Define the term $a_n$ in Laurent's series expansion $\sum_{n=-\infty}^{\infty} a_n(z-a)^n$ of $f$ centered on $z=a.$ classify the singularity $ z=a.$
a)$f(z)=\frac{z^2+1}{z(z+1)}, a=0.$
b)$f(z)=\frac{1}{z(z-1)}$ for $a=0.1.$
we have the following formula $a_n = \frac{1}{2 \pi i} \int_{\gamma} \frac{f(z)}{(z-a)^{n+1}}dz$
So I need to do
a) $a_n = \frac{1}{2 \pi i} \int_{\gamma} \frac{f(z)}{(z-a)^{n+1}}dz = \frac{1}{2 \pi i} \int_{\gamma} \frac{\frac{z^2+1}{z(z+1)}}{z}dz$ ?
b)$a=0 \to a_n = \frac{1}{2 \pi i} \int_{\gamma} \frac{f(z)}{(z-a)^{n+1}}dz = \frac{1}{2 \pi i} \int_{\gamma} \frac{\frac{1}{z(z-1)}}{z}dz$?
$a=1 \to a_n = \frac{1}{2 \pi i} \int_{\gamma} \frac{f(z)}{(z-a)^{n+1}}dz = \frac{1}{2 \pi i} \int_{\gamma} \frac{\frac{1}{z(z-1)}}{z-1}dz$?

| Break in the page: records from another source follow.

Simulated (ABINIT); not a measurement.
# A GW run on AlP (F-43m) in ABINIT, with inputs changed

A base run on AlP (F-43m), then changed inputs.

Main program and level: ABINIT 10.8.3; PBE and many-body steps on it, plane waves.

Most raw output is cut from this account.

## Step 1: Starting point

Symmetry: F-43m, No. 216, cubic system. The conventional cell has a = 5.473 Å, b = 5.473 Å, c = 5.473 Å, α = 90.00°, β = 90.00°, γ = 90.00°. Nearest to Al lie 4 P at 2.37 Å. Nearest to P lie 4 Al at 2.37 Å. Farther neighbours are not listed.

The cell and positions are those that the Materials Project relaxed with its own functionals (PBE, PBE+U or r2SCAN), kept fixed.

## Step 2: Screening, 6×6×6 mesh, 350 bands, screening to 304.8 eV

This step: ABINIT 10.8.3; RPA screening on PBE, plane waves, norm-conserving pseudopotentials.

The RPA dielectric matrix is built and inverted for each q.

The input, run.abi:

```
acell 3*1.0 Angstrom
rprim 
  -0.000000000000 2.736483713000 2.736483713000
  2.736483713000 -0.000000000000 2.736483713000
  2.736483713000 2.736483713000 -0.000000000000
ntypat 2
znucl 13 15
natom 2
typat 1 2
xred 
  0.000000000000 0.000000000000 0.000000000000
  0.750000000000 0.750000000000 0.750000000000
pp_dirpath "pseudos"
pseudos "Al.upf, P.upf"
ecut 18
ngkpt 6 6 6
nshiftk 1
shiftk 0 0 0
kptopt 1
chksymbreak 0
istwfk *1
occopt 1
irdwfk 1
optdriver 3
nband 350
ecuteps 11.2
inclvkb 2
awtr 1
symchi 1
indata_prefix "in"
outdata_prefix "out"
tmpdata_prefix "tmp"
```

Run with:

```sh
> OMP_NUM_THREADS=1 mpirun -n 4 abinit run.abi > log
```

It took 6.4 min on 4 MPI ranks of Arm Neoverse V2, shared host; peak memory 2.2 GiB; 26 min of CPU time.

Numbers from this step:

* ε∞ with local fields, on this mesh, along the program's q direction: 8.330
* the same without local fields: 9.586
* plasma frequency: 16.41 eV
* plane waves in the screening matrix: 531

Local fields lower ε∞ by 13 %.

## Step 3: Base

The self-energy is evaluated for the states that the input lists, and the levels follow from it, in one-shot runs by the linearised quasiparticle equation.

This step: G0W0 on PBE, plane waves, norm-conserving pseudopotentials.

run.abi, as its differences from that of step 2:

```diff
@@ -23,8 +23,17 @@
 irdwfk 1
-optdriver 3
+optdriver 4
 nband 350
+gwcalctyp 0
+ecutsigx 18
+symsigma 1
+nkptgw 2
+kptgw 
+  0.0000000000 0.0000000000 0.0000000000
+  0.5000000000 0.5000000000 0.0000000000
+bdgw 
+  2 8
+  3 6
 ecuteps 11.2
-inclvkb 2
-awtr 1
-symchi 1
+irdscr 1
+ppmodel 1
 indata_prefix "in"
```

If it is that, how do I solve this integral?
Thanks.
You don't need that formula.
a) For each $z\in\Bbb C$ with $|z|<1$, you have\begin{align}\frac{z^2+1}{z+1}&=z-1+\frac2{z+1}\\&=z-1+2\sum_{n=0}^\infty(-1)^nz^n\\&=1-z+2\sum_{n=2}^\infty(-1)^nz^n.\end{align}Therefore, if $z\ne0$,$$\frac{z^2+1}{z(z+1)}=\frac1z-1+2\sum_{n=1}^\infty(-1)^{n+1}z^n.$$So, $0$ is a simple pole.
b) Near $0.1$, $\frac1{z(z-1)}$ is the quotient of two analytic functions, and therefore it is an analytic function. It follows that $0.1$ is a removable singularity of $f$.